Sent by Max | 3:55 PM | 5-6-2008

For many (perhaps millions of people), Homeland Security Presidential Directive 12 (2004) requires large numbers of federal contractor employees doing non-sensitive, routine work to authorize an intrusive "security clearance" or "security screening" or be fired or not allowed to be hired. The authorization allows the government to ask ANY question of ANY person, gather information about relatives and friends, obtain your fingerprints, answers to senstive questions, potentially share responses with other agencies here and abroad, etc. HSPD-12 has led to lawsuits (see http://hspd12jpl.org), petitions, letters to agency heads, concern from members of Congress, etc. More than a few people refuse to comply, so the policy has a chilling effect. (Imagine being asked to do research on global warming under contract but then told you have to submit all sorts of personal information and authorize a background check first. Many scientists would simply say no. In my case it was education research about public schools.) Lots of people feel they have no choice because they need the work -- yet at the same time many believe the policy is unwise or illegal.

Sent by Andy | 5:18 PM | 5-6-2008

Written and signed oaths are the most outdated form of compliance. This goes back to promises of allegiance oaths that Japanese Americans were persuaded to sign after Pearl Harbor. We are a nation of mixed races and religions and not every part of the Constituion will match up exactly. I also think it shows lack of integrity to give and oath like that to a person whom you do not know all of there beliefs. You're just "calling them out" over words.
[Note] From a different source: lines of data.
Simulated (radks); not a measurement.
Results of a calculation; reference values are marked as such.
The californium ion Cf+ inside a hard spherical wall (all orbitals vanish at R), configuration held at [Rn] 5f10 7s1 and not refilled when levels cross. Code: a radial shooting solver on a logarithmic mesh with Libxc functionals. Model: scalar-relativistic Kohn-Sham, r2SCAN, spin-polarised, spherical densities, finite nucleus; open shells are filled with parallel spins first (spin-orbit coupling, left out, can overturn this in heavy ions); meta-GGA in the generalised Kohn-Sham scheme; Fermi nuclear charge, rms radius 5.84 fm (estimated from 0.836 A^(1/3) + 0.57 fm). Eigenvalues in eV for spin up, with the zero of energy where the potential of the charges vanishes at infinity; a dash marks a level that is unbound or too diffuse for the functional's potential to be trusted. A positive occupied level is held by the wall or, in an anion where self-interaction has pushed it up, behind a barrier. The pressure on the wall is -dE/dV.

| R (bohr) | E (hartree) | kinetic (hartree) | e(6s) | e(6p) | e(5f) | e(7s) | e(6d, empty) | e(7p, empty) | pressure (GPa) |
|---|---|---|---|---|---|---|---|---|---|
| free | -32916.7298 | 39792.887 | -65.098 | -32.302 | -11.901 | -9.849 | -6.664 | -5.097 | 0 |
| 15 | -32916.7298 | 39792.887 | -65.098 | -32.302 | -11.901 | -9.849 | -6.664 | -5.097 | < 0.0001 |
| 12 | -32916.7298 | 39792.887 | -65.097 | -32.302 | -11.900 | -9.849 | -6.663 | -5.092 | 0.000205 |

Sent by Angry Charles | 6:01 PM | 5-6-2008

It is the part that says "against all enemies foriegn and domestic" that bothers me the most. Who decides who an enemy is? Is a university dean or administrator or board of trustees? Can a state legislature, Congress or the President really decide whether I can be a public employee based upon my signature on a loyalth oath?
If I do sign such an oath and then exercise my constitutional right to say, protest the War in Iraq, can I lose my public employment?
This seems to me as unconstitutional (not withstanding who occupies the Supreme Court.

Sent by Steven Faulding | 7:04 PM | 5-6-2008

Why not take job in the civilian sector. The government should expect people to support and defend the Constitution. Defense does not have to mean armed defense!

Sent by Chris Daniels | 7:15 PM | 5-6-2008

When hired by a state of California control acency I raised my right hand and the oath was administered in person!
Upon leaving the room I made a mental note to read the constitution of the state of California to see what was in there, as I had just sworn to uphold it.
I do not mind defending my constitutions though, especially since they were paying me and they had health coverage.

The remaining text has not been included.